Instead of inviting him to present, the board threatened him. Citing state laws that make it illegal to practice engineering without a license, the board told Järlström that even calling himself an “electronics engineer” and the use of the phrase “I am an engineer” in his letter were enough to “create violations.”
Järlström fights back. He has decided to sue the state board arguing that it is unconstitutional for the state government to require him to have a permit to do mathematics, and a national libertarian law firm, the Institute for Justice, has thrown their support behind him.
Sam Gedge, an attorney at the Institute for Justice, discussed the situation in a statement.

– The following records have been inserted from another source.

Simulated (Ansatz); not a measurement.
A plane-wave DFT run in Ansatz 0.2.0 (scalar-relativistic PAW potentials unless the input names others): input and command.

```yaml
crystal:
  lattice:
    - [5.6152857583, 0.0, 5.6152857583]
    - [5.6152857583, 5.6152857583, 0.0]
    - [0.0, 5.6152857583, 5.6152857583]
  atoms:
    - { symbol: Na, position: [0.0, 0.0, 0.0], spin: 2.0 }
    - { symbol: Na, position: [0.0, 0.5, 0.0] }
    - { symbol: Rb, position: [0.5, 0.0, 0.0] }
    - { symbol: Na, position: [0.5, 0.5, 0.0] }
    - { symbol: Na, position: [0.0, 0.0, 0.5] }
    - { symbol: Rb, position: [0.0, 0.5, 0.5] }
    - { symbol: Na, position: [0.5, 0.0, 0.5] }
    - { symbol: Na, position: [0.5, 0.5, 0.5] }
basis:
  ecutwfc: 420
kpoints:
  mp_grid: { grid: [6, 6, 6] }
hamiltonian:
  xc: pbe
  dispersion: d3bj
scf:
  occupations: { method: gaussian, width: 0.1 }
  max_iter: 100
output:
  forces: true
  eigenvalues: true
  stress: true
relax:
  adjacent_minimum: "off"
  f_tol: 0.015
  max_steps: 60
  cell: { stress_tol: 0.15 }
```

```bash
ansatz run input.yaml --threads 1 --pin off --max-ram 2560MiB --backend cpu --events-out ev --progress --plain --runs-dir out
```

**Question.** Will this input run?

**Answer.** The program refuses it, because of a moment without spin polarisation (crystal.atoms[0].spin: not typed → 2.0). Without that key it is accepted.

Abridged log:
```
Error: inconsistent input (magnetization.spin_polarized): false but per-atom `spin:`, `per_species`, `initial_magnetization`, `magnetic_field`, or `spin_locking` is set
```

“Criticizing the government’s engineering isn’t a crime; it’s a constitutional right,” Gedge said.
“Under the First Amendment, you don’t need to be a licensed lawyer to write an article critical of a Supreme Court decision, you don’t need to be a licensed landscape architect to create a gardening blog, and you don’t need to be a licensed engineer to talk about traffic lights.”
Järlström’s background. Reason reported:
The notion that it’s somehow illegal for Järlström to call himself an engineer is absurd. He has a degree in electrical engineering from Sweden, worked as an airplane camera mechanic in the Swedish Air Force, and has worked in a variety of technical jobs since immigrating to the United States in 1992. In Oregon, though, all that matters is whether he has a state-issued license.
Why is this important? As Reason pointed out, this isn’t an isolated case — Oregon has pulled stunts like this before.
This appears to be a disturbing, and dangerous, case of the government trying to exert control over every aspect of our lives. Thankfully Järlström is fighting this insanity, and hopefully something is done about it.